How to Recover After Identity Theft
Mitigate the Damage and Repair Your Credit
The unthinkable has happened. You've just learned that your identity was stolen. Now what?
First off, take a deep breath and tell yourself not to panic. Panic is your worst enemy in any situation because it increases your stress and fuels irrational thinking. Instead, try to remain calm and stay focused on what you can do to improve your situation.
Yes, it could take a long time before everything is back to normal, but things will get back to normal as long as you follow the correct steps. Here are actions you can take to help you regain control of your identity.

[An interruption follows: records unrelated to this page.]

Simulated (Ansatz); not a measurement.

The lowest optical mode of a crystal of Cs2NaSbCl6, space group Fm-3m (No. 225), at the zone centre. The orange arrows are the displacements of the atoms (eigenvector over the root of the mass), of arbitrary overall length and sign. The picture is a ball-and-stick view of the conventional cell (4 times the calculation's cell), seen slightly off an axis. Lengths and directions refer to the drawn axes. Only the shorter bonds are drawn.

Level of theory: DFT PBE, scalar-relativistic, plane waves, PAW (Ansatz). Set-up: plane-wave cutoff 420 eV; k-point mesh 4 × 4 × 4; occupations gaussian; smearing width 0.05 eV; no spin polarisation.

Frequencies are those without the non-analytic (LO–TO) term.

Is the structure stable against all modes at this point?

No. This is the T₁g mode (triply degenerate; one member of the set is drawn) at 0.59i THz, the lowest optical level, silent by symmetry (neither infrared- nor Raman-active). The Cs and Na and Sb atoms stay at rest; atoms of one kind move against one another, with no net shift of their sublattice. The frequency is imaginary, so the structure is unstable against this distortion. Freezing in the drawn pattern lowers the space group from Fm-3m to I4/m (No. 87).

Discovering that your identity was stolen is both shocking and scary. The fact of knowing your identity was stolen is shocking enough, but many people receive an extra shock because they don't catch it until after the damage has been done. You may not discover the identity fraud until you receive a tax bill, have a mortgage application denied, or get arrested for something you didn't do.
One key to recovering from identity theft quickly is to act quickly. Reporting the theft to the right agencies is critical. The Federal Trade Commission (FTC) Identify Theft Bureau should be the first agency you contact.
When your identity is stolen, you can expect that your credit has likely been compromised. The thief may have opened multiple credit cards in your name and maxed them all out. As a result, your credit report may now reflect problems you didn't create, and that may cause serious issues down the line. Instead of waiting to see what happens, you can begin monitoring your credit report and managing any financial damage that has been done. Take diligent notes as you contact credit bureaus to inform them of the fraud, as well as any mistakes you find in your credit report.
You should also take this step with your financial institutions, especially any card issuers you may have. Let them know what happened so they can be on the alert for any fraudulent activity. Identify any fraudulent charges and note any conversations you have with customer service representatives.
Many victims don't discover identity theft until after the damage has been done, and you will eventually dispute those transactions, but your first step should be stopping any further fraud by getting credit bureaus and financial institutions involved.
Another way to prevent further fraud is to place a security freeze or fraud alert on your credit profile. A fraud alert is a service that is offered through the credit bureaus. It adds one more layer of protection to your identity. If you (or someone pretending to be you) applies for credit, the creditor will be prompted to verify your identity before extending a line of credit.
A security freeze, or credit freeze, is a service that will lock down a person’s credit file so that a lender cannot check their credit. This will prevent criminals from opening new accounts under your name. If you want to open a new account, you can request a temporary lift, apply for the new line of credit, and then let the freeze resume after the application process is finished.
After realizing you were the victim of identity fraud, one of your first instincts might be to call the police. Unfortunately, local police rarely have the resources to address cybercrimes such as identity theft.
However, there are situations in which filing a police report with local authorities is useful. For example, if the thief left clues about their identity, you'll want to share that information with the police. If the thief used your identity while being arrested or during a traffic stop, that's another reason to involve law enforcement. In some cases, credit bureaus or financial institutions may request that you file a police report.
When you file an identity theft police report, you will want to provide a lot of specific information. Include any specific dates, transactions, new accounts, or businesses involved in the fraud. Once you have filed an identity theft police report, make sure you receive a copy of it.
Once you've done all you can to prevent future fraud, it's time to start cleaning up whatever mess the fraudster managed to make. Dispute fraudulent transactions, accounts, and claims with the appropriate entities. You have certain rights when it comes to disputing these fraudulent claims, but it helps to act quickly and make firm requests for the fraudulent activity to be wiped from your account.
Even when you're moving quickly and handling everything properly, you'll encounter roadblocks on the way to recovering your identity. Some of those roadblocks can be cleared if you understand your rights as a consumer. The FTC can inform you of your rights.
Visit the website of the Identity Theft Bureau of the FTC, where you will find dozens of resources for identity fraud victims. Among the tools, you'll find sample letters to write, contact information, and much more.
Some identity theft victims falsely assume that, once they've cleaned up the damage from one identity thief, then the whole ordeal is over. That isn't true. It isn't uncommon for identity thieves to repeatedly strike the same victims. Furthermore, the initial thief may have obtained your information through a widespread data breach, and if that's the case, then chances are good that someone else has your information, as well.
To protect yourself against future identity theft, you need to constantly monitor your credit and be vigilant against future identity theft attacks. That means guarding sensitive paperwork and information, closely tracking your financial accounts, and using tools like security freezes whenever possible.